To hear Katherine Owens speak of her 30 years at Undermain Theatre is to hear of a scene that has ebbed and flowed. One that embraced experimental work in the 80s, to move into a slightly more conservative 90s, eventually adopting a self-awareness in the late 2000s, as the arts in Dallas were seeing civic recognition with expensive gestures like the Dallas Arts District. Last year, I wrote a piece for Arts & Culture Texas about the rich history of the Dallas theater scene. One on the forefront of the regional theater movement, thanks to pioneers like Margo Jones and Norma Young. And a scene that, like the rest of the city, has wrestled with its identity, in light of its neighbors: the refined Houston, and the progressive Austin.

But right now, I just want to take a minute to say that I don't think I've ever seen the theater scene healthier than it is right now.

2015 is stacking up to be the year of world premieres in Dallas. With Will Power's Stagger Lee at the Dallas Theater Center, Everest at The Dallas Opera, and Jonathan Norton's Mississippi Goddamn at South Dallas Cultural Center as early examples, we've got even more coming.

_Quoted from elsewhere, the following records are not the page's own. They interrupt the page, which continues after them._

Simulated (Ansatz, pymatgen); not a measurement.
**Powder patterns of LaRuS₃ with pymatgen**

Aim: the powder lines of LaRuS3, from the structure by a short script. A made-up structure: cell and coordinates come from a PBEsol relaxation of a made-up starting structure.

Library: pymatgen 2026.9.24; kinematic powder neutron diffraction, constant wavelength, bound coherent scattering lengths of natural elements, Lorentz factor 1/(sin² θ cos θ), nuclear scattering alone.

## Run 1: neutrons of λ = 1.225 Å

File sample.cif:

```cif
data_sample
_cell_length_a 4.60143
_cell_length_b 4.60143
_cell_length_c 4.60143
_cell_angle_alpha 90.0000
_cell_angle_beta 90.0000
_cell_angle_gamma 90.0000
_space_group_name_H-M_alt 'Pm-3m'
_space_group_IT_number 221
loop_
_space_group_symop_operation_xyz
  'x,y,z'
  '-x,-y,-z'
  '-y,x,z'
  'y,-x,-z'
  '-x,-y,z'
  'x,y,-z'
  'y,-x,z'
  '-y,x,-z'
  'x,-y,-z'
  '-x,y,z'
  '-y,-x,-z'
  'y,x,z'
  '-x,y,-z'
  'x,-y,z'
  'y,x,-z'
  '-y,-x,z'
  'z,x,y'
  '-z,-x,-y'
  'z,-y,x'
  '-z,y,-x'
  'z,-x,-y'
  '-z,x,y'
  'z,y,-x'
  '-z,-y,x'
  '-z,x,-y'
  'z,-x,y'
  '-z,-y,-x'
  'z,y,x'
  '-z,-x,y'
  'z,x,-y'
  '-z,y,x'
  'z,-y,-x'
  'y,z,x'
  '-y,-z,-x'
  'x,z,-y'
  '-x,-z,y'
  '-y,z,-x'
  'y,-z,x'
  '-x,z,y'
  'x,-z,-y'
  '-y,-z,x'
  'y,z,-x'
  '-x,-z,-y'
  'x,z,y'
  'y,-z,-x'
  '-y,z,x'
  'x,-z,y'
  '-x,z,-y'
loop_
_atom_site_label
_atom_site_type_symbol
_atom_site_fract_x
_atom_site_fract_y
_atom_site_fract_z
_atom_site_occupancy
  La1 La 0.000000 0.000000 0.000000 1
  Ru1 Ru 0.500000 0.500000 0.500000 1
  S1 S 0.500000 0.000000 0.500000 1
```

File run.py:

Currently ongoing is the new play competition at Teco Theatrical Productions. This week, the long-running Out of the Loop Fringe Festival at WaterTower Theatre takes the stage with new work from dance and theater companies. Next week Wilde/Earnest, Lee Trull's "party in a play" takes the stage at Kitchen Dog Theater. In June, Theatre Three debuts a new musical about small town girls with big dreams (let's hope the show is less cliched than it sounds), The Kountry Girls. In September, DTC is at it again with the world premiere of Moonshine: That Hee Haw Musical and again in December with the world premiere of MacArthur Genius Grant winner Samuel D. Hunter's Clarkston. And there are rumblings of another world premiere coming to a Dallas stage this fall.

All of that is in addition to the continuous new output of Ochre House Theater, the occasional Dead White Zombies immersive shows, Kitchen Dog Theater's New Works Festival, the upstart company Shakespeare in the Bar, the regional debuts of important American work at Undermain and Second Thought Theatre, and of course independent companies like Wingspan Theatre, Echo Theatre, and others who use the Bath House Cultural Center as a home base. And it shouldn't go without noting that the AT&T Performing Arts Center has finally shown an interest in bringing both local theater (The Elevator Project) and important touring theater (Off Broadway on Flora) to the arts district.

In a city where critics have bemoaned the lack of diversity on stages and the seeming disinterest in new work in favor of playing it safe, it appears that 2015 is the year artistic directors decided to start taking risks. Not to mention the acting and design talent overflowing on Dallas stages and the collaborative spirit of playwrights teaming up with local bands, musicians and artists. And sure, we'd like to see more female playwrights on that list of world premieres too, but it's a start.

I'm not saying that everything on stage right now is brilliant or entertaining, and I'm certainly not recommending you sit through it all. Lord knows, I won't. But a lot of it is going to be pretty damn good, so it might be a good time to perk up and venture into one of the theater houses in North Texas.